Between the saturation of landfills and the need for recycling, Kericho County, located 270 km from Nairobi, is committed to converting urban waste into energy. The implementation of this project, supported by local authorities, will eventually reduce greenhouse gas emissions.
In Kenya, Kericho County wants to provide a sustainable solution to the problem of solid waste pollution. To do so, the local authorities in partnership with the non-governmental organization (NGO) Practical Action will set up a waste-to-energy plant, the capacity of which has not yet been disclosed. The facility will create jobs.
According to Richard Mitei, Kericho County’s Water, Energy, Environment and Natural Resources Officer, the program will also provide 900 pedal garbage cans and 4,500 bags, as well as a full set of 250 personal protective equipment to the county’s residents, who will be trained in the use of the devices.

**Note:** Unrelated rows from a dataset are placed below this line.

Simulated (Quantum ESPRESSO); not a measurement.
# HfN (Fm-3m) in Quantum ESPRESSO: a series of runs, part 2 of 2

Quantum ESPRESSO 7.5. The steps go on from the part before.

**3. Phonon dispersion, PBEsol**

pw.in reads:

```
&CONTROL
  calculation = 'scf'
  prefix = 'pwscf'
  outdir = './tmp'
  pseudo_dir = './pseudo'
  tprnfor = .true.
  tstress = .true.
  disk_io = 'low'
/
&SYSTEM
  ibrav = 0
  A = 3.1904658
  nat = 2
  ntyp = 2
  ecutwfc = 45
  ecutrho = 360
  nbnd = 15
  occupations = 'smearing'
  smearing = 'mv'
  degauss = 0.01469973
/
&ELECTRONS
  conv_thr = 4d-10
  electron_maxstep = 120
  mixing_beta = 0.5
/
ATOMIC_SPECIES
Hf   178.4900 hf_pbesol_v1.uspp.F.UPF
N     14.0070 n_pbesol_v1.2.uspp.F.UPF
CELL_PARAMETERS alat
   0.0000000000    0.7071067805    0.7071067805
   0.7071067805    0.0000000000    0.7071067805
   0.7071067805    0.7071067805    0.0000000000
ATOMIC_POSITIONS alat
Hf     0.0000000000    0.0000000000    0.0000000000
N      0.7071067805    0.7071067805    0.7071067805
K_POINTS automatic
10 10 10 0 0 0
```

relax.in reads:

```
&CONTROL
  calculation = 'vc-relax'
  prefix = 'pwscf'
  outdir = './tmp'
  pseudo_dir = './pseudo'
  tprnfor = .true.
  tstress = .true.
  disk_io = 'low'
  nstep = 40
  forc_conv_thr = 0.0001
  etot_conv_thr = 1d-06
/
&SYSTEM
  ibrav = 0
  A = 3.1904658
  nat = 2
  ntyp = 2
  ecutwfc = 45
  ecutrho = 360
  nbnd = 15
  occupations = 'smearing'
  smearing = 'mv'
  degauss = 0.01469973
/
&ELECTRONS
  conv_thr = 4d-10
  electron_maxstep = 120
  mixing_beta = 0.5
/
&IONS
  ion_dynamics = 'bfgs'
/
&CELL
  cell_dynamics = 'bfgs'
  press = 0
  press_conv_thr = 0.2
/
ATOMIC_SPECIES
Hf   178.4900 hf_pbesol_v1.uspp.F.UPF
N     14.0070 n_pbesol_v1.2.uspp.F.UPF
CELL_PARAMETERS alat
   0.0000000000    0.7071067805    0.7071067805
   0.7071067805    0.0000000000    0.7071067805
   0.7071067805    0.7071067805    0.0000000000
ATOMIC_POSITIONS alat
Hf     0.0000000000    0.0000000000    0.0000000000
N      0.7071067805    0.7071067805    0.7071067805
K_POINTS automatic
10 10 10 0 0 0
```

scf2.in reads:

Optimizing the waste management system
A report by the United Nations Environment Programme (UNEP) indicates that poor solid waste management or disposal contributes to 5% of global GHG emissions. In this context, the Kenyan government is increasingly promoting waste-to-energy initiatives to ensure a diversified electricity mix and decentralized power generation.
In Kakamega, for example, the Swedish energy company VR Holding AB is implementing a project to build a 10 MW solid waste-to-energy plant at a total cost of 6 billion Kenyan shillings (about $53 million). The recovered solid waste will be collected in Kakamega, Busia, Homa Bay, Trans Nzoia, Bungoma and Vihiga counties.